Tilde Substitution

JMN 2023-08-27 With the implementation of tip 602 https://core.tcl-lang.org/tips/doc/trunk/tip/602.md The information below no longer applies for Tcl9

The [file tildeexpand $path] and [file home] commands can be used to substitute ~ when desired.

I use an alias in my tclsh for commandline use: e.g interp alias "" ~ "" file join $::env(HOME)

Where previously you might type: glob -dir ~/.fossils * it becomes: glob -dir [~ .fossils] *

This bakes the homedir into the alias - which as far as I know is fine, as I'm not aware of any platforms that really allow a process to change the user it's running as - but in case it matters for some reason, you could always alias it as:

interp alias "" ~ "" apply {args {file join $::env(HOME) $args}}


Tcl supports csh-style tilde substitution. If a file name starts with a tilde, then the file name will be interpreted as if the first element is replaced with the location of the home directory for the given user. If the tilde is followed immediately by a separator, then the $HOME environment variable is substituted. Otherwise the characters between the tilde and the next separator are taken as a user name, which is used to retrieve the user's home directory for substitution.

The Macintosh and Windows platforms do not support tilde substitution when a user name follows the tilde. On these platforms, attempts to use a tilde followed by a user name will generate an error that the user does not exist when Tcl attempts to interpret that part of the path or otherwise access the file. The behaviour of these paths when not trying to interpret them is the same as on Unix. File names that have a tilde without a user name will be correctly substituted using the $HOME environment variable, just like for Unix.

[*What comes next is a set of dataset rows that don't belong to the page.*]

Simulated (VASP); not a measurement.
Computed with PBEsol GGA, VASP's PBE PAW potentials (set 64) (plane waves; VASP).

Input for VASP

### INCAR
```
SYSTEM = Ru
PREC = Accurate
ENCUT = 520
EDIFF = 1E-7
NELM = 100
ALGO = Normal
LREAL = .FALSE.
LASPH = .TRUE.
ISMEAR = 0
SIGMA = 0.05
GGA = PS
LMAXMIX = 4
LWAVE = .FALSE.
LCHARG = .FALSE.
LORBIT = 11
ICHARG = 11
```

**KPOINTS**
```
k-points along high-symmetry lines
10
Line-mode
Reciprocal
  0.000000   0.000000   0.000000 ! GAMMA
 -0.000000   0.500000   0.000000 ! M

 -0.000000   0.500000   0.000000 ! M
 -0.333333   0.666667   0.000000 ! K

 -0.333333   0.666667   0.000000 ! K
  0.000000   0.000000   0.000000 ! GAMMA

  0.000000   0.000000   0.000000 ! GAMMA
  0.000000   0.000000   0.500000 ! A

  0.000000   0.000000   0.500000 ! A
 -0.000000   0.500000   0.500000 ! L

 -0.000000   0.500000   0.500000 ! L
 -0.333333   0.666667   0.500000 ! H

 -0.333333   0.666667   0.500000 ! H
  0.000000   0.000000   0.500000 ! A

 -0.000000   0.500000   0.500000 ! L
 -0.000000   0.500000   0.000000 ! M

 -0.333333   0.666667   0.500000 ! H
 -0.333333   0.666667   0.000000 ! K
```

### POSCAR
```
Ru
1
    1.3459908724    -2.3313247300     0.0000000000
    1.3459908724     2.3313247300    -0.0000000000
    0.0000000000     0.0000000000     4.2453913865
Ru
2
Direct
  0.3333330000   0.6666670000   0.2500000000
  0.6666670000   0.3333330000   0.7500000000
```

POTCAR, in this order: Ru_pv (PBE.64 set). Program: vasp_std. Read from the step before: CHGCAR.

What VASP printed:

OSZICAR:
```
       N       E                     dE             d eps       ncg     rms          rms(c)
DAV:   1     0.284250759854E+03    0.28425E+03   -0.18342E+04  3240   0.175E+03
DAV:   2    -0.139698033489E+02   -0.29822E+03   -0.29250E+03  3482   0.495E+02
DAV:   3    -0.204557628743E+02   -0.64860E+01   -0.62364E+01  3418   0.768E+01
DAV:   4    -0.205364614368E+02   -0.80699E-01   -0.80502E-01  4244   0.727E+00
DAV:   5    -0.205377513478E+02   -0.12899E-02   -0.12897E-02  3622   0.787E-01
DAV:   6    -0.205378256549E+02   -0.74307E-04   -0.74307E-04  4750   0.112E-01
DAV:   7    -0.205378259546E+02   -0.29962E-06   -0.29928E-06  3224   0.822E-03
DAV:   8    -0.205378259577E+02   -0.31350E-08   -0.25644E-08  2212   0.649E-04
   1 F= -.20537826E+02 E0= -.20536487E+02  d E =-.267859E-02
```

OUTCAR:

Tilde substitution considered harmful

SEH: Many Tcl programmers have encountered the situation of writing code that takes lists of arbitrary file names as input, having that code work perfectly well for considerable time, then suddenly seeing it blow up and start throwing errors for no evident reason. Upon looking into the matter, said programmer discovers that the blowups occur when the first character of an input pathname is a tilde, and realizes the horror of tilde substitution; that is, sometimes when a path name starts with a tilde, the interpreter attempts to replace the tilde with a guess at a home directory value, which may or may actually exist, whether or not such substitution might make sense in context.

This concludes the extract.